This Blog is about

love. work. play. stress. learning. failing. succeding. laughing. crying. Basically, Life.

Sunday, March 12, 2006

on being placed out of a rat race into the real world

I wonder if being in the Singapore education system was somehow damaging to my ego. I never think anything I do is amazing or exceptional but apparently, I'm beginning to realize that sometimes the people who work with me do.

To begin with a disclaimer, I'm one of the fastest readers I know. What that essentially means, is that I'm really good at reading through things fast and gaining an understanding of them. For some strange reason I'm also good at pulling them up again when somebody needs a certain point found in one of those documents. But useful as it may be in the working world, reading fast is not a skill that anyone really needs in the school system. Certainly it helps, but there are no exams that test you on how fast you read.

There are other things that I do well at work at and as a result am appreciated at work which is somewhat of an ego boost. For 12 years of my life, no matter how well I did, there was always someone better or something better that I could be acheiving and in many ways we were all brainwashed to think that way. Do well in school? There could be a better school that you should be aiming for. Even in the 4 years of college here, some of that brainwashing hung over, with a GPA of 3.9 something, there is this faint nagging feeling of why was it not a 4? And no matter how effortlessly it all comes by, there are always the geniuses who go drinking all night and whiz through the exams with 100% to compare yourself to.

At work though, there are so many immeasurable things. Intelligence alone doesn't get you anywhere, neither does social skills. I like that there's no proper way to quantify how well you do any longer, because there is no pressure. I do the best that I can do and that's that. Which is why praise comes as an unexpected surprise and ego boost.

Thursday, March 09, 2006

連れてくれる誰か

<。。。でも、おれはずうと待ってたからなあ。。。連れてくれる誰か>

I don't have the book here with me now but in "A game of you", it was said that Little boys dream of being third sons, tailors but not princes where little girls dream of being princesses, that some day they would be claimed by their real mothers and fathers in a kingdom where they were the princess.
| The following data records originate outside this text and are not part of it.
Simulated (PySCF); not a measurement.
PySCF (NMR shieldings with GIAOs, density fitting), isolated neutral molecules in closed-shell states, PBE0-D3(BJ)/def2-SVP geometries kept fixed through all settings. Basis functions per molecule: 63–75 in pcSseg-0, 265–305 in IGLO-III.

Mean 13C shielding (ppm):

I guess all girls have a wish to be swept off their feet, taken away from it all and never to again have to worry and care about anything in the world and perhaps that's just an element of social conditioning.

No matter how independent, mature, and self-sufficient I become, and no matter how increasingly my rational brain tells me I could never be happy if I didn't have challenging problems to solve at work, there's still a faint hope of that little girl in me somewhere that someday someone will just take me away from it all.